Tuesday, August 17, 2010

Farewell, My Lovely



After reading Kent Jones' appreciation in the latest Film Comment, I watched the 1975 version of Farewell, My Lovely starring Robert Mitchum, something I've been wanting to do since I saw this as an adolescent. Not exactly a must see, it still has enough of a pessimistic streak, attention to period detail and odd but interesting casting characteristic of the 70s to make it worth a look. Mitchum as Philip Marlowe is kind of fun at first, but then it gets weird and sort of sad, particularly when he's kissing a woman half his age, diving behind cars to avoid being shot or stumbling around in a heroin daze. Part of the problem is Mitchum was 54 at the time, and I guess I never expected Marlowe to live that long. I assumed he'd eventually mouth off to the wrong person or his past would catch up with him. He was supposed to be in his mid 40s around the time of Playback, the last Chandler novel in which he appears, so I suppose mid 50s isn't that far fetched. It didn't help matters that this guy basically reinvented Marlowe for the 70s two years earlier, in a completely opposite direction that Mitchum took him. Altman's The Long Goodbye and Dick Richards' Farewell make for interesting genre contrasts, with Altman's film being very American New Wave and Richards' stuck in a more or less old fashioned studio mode. And though Jerry Goldsmith's score for Farewell seems to be a bit more successful as a self-consciously hommage than the other elements of the film, to my ears it borrows a bit too much from John Williams' excellent Long Goodbye score.

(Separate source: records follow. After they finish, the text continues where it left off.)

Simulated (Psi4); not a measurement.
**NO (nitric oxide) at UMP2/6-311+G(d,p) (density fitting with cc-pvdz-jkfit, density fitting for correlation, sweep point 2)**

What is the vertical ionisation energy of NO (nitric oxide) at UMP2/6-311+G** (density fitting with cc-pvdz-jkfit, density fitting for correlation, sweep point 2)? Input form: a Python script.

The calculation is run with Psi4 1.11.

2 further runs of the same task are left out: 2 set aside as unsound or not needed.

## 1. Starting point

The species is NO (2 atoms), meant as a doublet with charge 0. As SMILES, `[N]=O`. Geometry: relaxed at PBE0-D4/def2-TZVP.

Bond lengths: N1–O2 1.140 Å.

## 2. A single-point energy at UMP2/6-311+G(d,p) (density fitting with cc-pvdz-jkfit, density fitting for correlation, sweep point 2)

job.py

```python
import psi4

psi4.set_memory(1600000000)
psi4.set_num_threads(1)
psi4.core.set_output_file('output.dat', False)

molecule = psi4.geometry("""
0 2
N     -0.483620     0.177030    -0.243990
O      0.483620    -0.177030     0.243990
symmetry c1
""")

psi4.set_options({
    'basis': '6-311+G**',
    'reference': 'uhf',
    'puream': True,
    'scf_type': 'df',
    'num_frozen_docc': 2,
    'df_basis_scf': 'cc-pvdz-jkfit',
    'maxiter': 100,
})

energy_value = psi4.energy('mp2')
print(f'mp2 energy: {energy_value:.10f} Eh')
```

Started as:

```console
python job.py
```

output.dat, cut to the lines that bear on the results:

The most interesting thing in the film for me was Charlotte Rampling as the femme fatale. She does a pretty amazing Bacall impersonation early on in the film, getting Bacall's tone and inflection just right. She continues in this playful manner until it's time to start shooting people, atwhich point she gets that look in her eye and becomes the complex, emotionally troubled woman she seems to enjoy playing so much. Can't wait to see what Todd Solondz's got in store for her, Pee Wee and Omar.